Using the Hadoop File Input step on the Spark engine

Last updated
Save as PDF

You can set up the Hadoop File Input step to run on the Spark engine. Spark processes null values differently than the Pentaho engine, so you may need to adjust your transformation to process null values following Spark's processing rules.

General

Enter the following information in the transformation step name field.

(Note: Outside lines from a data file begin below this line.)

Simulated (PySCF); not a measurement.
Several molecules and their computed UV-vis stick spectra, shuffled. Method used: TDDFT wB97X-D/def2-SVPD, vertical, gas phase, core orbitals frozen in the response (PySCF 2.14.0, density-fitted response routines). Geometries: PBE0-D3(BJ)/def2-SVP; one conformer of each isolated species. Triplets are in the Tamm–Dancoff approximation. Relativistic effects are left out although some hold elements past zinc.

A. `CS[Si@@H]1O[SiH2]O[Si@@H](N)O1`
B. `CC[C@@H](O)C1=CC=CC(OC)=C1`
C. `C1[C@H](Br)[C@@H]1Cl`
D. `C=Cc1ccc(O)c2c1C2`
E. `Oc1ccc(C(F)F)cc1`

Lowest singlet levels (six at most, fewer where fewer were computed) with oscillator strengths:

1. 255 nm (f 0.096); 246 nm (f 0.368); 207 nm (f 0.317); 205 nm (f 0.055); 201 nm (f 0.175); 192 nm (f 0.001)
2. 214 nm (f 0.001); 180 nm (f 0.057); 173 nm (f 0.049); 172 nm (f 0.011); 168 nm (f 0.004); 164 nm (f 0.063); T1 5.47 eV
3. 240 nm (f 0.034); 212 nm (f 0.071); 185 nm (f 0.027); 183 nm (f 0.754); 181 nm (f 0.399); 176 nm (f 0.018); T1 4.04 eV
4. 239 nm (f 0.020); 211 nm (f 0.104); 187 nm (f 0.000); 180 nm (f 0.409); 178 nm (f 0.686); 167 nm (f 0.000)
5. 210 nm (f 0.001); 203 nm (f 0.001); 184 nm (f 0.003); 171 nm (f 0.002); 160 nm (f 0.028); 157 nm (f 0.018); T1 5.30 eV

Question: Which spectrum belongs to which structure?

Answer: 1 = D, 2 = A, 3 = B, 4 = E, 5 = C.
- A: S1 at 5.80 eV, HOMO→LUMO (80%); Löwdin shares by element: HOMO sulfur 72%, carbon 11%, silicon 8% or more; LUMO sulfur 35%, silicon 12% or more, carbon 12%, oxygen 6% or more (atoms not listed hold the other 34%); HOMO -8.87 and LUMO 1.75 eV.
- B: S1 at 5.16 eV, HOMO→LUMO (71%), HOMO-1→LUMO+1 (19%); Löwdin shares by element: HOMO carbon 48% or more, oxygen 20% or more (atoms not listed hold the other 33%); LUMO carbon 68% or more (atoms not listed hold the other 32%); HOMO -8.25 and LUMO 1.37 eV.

Step Name: Specifies the unique name of the transformation step on the canvas. The Step Name is set to Hadoop File Input by default.

Options

The Hadoop File Input step features several tabs with fields for setting environments and defining results. Each tab is described below.

File tab

In the File tab, you can specify options for the environment and other details for the file you want to input.

Option	Description
Environment	Select the Hadoop cluster where your file resides. See Connect to a Hadoop cluster with the PDI client for instructions on establishing a connection.
File/Folder	Specify the location and/or name of the text file to read. Click the Ellipsis (…) button to navigate to the source file or folder in the VFS browser.The Spark engine assumes HDFS.
Wildcard (RegExp)	Specify the regular expression you want to use to select the files in the directory specified in the File/Folder field. For example, you may want to process all files that have a `.txt` output. See Selecting a file using regular expressions for examples of regular expressions.
Required	Indicate if the file is required.
Include subfolders	Indicate if subdirectories (subfolders) are included.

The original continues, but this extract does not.